Trump Touts Lowest Unemployment Rate on Record

January 6, 2018 Updated: January 8, 2018

President Donald Trump took to Twitter on Saturday morning to celebrate the lowest unemployment rate for black people in 45 years.

Trump’s claim is based on official Bureau of Labor Statistics data released on Friday, Jan. 5. Based on the data, the black unemployment rate is the lowest on record. The Hispanic unemployment rate also fell to a record low in November.

“I am so happy about this News!” Trump wrote.

The gap between black and white unemployment also shrunk to a record low in June, Business Insider reported.

White House spokesman Raj Shah attributed the improvement in the black unemployment rate to Trump’s economic policies.

In the tweet, Trump cited a Washington Post article about his first-year performance on employment numbers. Trump inserted “of all places” in the message since the article is a rare positive piece on the president by the liberal newspaper.

The post article cited several key metrics on which Trump outperformed his predecessor, Barack Obama.

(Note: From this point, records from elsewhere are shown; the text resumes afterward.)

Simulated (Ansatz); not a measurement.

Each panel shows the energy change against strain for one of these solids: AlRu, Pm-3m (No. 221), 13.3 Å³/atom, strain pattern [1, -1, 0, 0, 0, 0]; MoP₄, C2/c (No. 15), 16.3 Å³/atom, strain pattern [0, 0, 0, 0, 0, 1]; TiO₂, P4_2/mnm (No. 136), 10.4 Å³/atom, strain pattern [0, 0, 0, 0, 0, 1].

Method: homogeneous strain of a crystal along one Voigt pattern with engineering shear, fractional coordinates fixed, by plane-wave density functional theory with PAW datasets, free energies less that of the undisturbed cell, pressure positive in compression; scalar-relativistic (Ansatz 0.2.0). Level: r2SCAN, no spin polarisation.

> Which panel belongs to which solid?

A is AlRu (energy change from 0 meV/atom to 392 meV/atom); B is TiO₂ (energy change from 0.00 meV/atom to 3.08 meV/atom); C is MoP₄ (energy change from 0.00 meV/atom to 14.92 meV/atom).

While the unemployment rate fell by 0.7 percent during Trump’s first year in office, it soared 2.1 percent during Obama’s first year. Obama’s first-year unemployment rate rose more than that of any president on record, the Post’s analysis shows.

Trump’s first year, meanwhile, was topped only by Bill Clinton and Jimmy Carter, who had recorded a better drop in the unemployment rate during their first years.

Trump also delivered on a campaign promise to grow manufacturing jobs. The United States added 184,000 manufacturing jobs during Trump’s first year in office. During Obama’s first year in office, the United States lost more than one million manufacturing jobs.

December became the 87th straight month in which companies hired more people than they fired, continuing the longest stretch of job growth on record, reported Business Insider.

More than one million Americans are set to receive or have already received pay bonuses based on Trump’s tax reform package, according to a list maintained by Americans for Tax Reform. At least 40 companies have announced bonuses of up to $2,000 for their employees with many raising the base wage across their workforce and committing to invest in their U.S. operations.

But the significant bonuses from these companies will take some time to reflect on wage-growth data, Andrew Chamberlain, the chief economist at Glassdoor, wrote in a preview of the jobs report.